In life there’s a lot you can’t plan for, no matter how hard you try.

No matter how well you prepare, you can’t imagine what loss will be like. You will have days that seem simple, straight-forward and just like always, leaving you smiling. Then there will be plenty of days when nothing makes sense. Everything feels unfamiliar and overwhelming.

 

On so many days, in so many ways, I had very little way of knowing whether I was doing OK.

I couldn’t get a handle on life in the way I always had, by asking those closest to me. They too were bewildered and often asked the same questions. So often everything felt altogether upside down. It was easy to get overwhelmed.

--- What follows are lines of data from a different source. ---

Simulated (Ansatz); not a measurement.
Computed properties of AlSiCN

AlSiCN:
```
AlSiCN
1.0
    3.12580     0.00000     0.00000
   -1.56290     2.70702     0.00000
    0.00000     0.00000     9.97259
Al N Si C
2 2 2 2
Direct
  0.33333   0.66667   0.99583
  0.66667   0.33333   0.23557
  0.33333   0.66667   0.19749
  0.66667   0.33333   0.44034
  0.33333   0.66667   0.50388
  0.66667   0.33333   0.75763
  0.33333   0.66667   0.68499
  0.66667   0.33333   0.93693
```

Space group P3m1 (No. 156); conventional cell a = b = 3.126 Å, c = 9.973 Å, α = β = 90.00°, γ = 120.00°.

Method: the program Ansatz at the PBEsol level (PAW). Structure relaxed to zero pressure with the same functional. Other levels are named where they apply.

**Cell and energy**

On more than one morning after Dad left us, I found myself overwhelmed by to-dos.  Without him, suddenly it seemed like there was more to do. A lot more. Dad rarely intervened, but again, there was always a sense from afar or with Dad nearby, whatever had to get done would get done. Dad was always only a phone call away, and he always had the solution in word or in deed. Now what? “Just be,” my wife reminded me. Oh yeah, Dad’s still here through his wisdom.

Born with cerebral palsy, there is a lot I can’t do. I have undeniable weaknesses, but more important is knowing and doing what I’m good at.

Like Dad taught me, I’m much better off focusing on becoming the best version of myself rather than getting bogged down in others’ highlight reels. That’s a lesson I have to revisit regularly.  

In the days, weeks and months after Dad left us, it was easy to think, “Well, they have it easy.  They have a dad.” Or, “My pain is a lot worse than what they’re going through.” Then one day, I read a passage from Brene Brown’s Rising Strong that really got me. “If there’s one thing I’ve learned over the past decade, it’s that fear and scarcity immediately trigger comparison, and even pain and hurt are not immune to being assessed and ranked.” Ooof. Yep, I’m still hurting.  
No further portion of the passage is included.